Heller and Frank purchase foreclosures in middle-income neighborhoods after the lender has taken the property back from the defaulting owner. They then sell the homes to lease-purchase tenants, making a 35% to 40% return on each investment. This process allows them to make money by buying properties at 10% to 20% below fair market value, charge fair market rental rates that are 25% to 50% greater than the mortgage payments, and then sell after about three years.
Heller suggests locating foreclosures by driving around and looking for bank-owned properties, calling mortgage companies directly, or working with realtors. “We buy residential real estate — everybody needs a place to live,” he says.
Tony Horner invests in real estate differently. He was living paycheck to paycheck when he began real estate investing six years ago. He has since made $7 million and owns a Virginia-based business that he built without using any of his own money.

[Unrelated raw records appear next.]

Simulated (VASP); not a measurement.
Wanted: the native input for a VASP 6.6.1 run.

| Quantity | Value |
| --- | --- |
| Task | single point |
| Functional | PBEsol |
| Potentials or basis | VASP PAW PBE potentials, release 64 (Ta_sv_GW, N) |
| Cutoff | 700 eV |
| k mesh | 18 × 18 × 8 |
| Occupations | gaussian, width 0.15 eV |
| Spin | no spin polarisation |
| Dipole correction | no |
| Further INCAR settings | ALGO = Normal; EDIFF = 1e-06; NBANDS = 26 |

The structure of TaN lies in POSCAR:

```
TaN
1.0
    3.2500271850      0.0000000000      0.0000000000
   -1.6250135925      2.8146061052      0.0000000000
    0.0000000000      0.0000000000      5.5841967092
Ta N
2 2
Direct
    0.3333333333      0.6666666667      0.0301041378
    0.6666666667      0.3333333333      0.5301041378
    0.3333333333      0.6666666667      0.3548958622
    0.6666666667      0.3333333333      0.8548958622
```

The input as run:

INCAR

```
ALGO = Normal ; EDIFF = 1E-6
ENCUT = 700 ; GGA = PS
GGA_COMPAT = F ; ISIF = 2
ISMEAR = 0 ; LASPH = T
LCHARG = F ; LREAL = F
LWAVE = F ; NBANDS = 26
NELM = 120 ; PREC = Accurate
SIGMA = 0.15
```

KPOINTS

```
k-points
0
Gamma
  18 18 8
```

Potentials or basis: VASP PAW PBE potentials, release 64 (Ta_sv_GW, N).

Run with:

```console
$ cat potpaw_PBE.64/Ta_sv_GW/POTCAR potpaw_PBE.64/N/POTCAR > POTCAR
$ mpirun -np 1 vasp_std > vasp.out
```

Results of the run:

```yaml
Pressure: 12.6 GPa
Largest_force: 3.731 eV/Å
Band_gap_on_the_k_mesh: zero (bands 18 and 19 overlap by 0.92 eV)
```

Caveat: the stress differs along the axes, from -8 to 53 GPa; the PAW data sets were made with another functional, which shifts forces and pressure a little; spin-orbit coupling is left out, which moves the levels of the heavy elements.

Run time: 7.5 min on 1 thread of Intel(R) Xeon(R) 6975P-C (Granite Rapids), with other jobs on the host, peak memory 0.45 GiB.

“I found people with money, found them deals, and didn’t have to put up any money to purchase property,” says Horner. He scours working-class neighborhoods for dilapidated housing, locates the property owners, and uses investors’ money to purchase and renovate the properties. He used phone books, tax records, and the Internet to find contact information for vacant property owners and met investors through his local real estate investment club or through referrals from realtors.
As Horner is an all-cash buyer, he must sell the properties fast in order to make money and repay his investors. He says there are many people willing to invest because he offers an excellent rate of return.
Despite their different methods, both Horner and Heller agree that doing your homework is key to investing. Heller cautions, “Be selective about the (real estate) seminars you attend to learn the business, read books, learn about a neighborhood, and find a niche. Get good at the process and then repeat it.”